World Shut Your Mouth (TV series)


World Shut Your Mouth is a hidden camera television series starring Dom Joly. It ran on Friday nights in 2005 on BBC One.
Dom Joly made his name on the similar series Trigger Happy TV on Channel 4, and it was from its great success that he was hired by the BBC to produce new programming. His first effort was an unsuccessful spoof chat show named This Is Dom Joly. The lack of success in conventional comedy prompted him to go back to his hidden camera roots and started to create a new series which was very similar to Trigger Happy TV, with short stunts overlaid with a soundtrack. He was the main participant in these stunts. As with his previous work, the programme had an emphasis on surrealism, with sketches such as a spying gnome and nerds taunting skateboarders.

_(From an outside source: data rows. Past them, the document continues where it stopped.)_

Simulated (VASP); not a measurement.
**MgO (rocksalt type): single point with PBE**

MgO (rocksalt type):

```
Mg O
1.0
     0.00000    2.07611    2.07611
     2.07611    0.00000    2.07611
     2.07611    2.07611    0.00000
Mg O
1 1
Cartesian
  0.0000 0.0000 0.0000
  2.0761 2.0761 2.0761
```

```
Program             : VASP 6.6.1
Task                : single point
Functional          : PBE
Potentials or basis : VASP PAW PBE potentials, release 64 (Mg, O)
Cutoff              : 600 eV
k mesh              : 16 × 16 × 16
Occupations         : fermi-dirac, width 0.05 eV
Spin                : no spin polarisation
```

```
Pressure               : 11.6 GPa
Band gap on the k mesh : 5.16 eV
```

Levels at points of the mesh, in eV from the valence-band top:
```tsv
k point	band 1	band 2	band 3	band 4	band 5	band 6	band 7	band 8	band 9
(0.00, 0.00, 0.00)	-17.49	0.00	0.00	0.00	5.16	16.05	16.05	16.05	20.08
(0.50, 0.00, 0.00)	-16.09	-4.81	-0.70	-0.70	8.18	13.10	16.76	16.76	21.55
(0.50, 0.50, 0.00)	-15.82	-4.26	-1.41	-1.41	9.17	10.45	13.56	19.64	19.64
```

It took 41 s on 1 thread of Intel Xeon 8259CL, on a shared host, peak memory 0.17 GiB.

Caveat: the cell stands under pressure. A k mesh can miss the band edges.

Where Trigger Happy TV took place in various places around the United Kingdom, the larger budget of World Shut Your Mouth allowed for international travel and filming, and many of the stunts took place at, or near, major international landmarks. There were subtle changes in directorial style, with zooms and close-up shots of the public's reaction to the various pranks. The team working on World Shut Your Mouth was also larger. Trigger Happy TV was mainly the work of Joly and Sam Cadman, with Joly doing the stunts and Cadman filming. In World Shut Your Mouth, Dom Joly did the stunts, and produced the show with Richard Webb. Janet Knipe directed and Al Campbell filmed. The show also starred Danny Wallace in minor supporting roles for some of the stunts, and he also helped develop some ideas for the show.
In January 2005 World Shut Your Mouth began to be shown at 10.35 Friday night on BBC One. Despite its critical success it only ran for one series, which was later released on BBC DVD on 9 May 2005. The DVD featured an entire extra episode that never aired, plus audio commentary on all the episodes.
The series was named after the 1987 Julian Cope hit "World Shut Your Mouth" and Cope's 1984 album of the same name.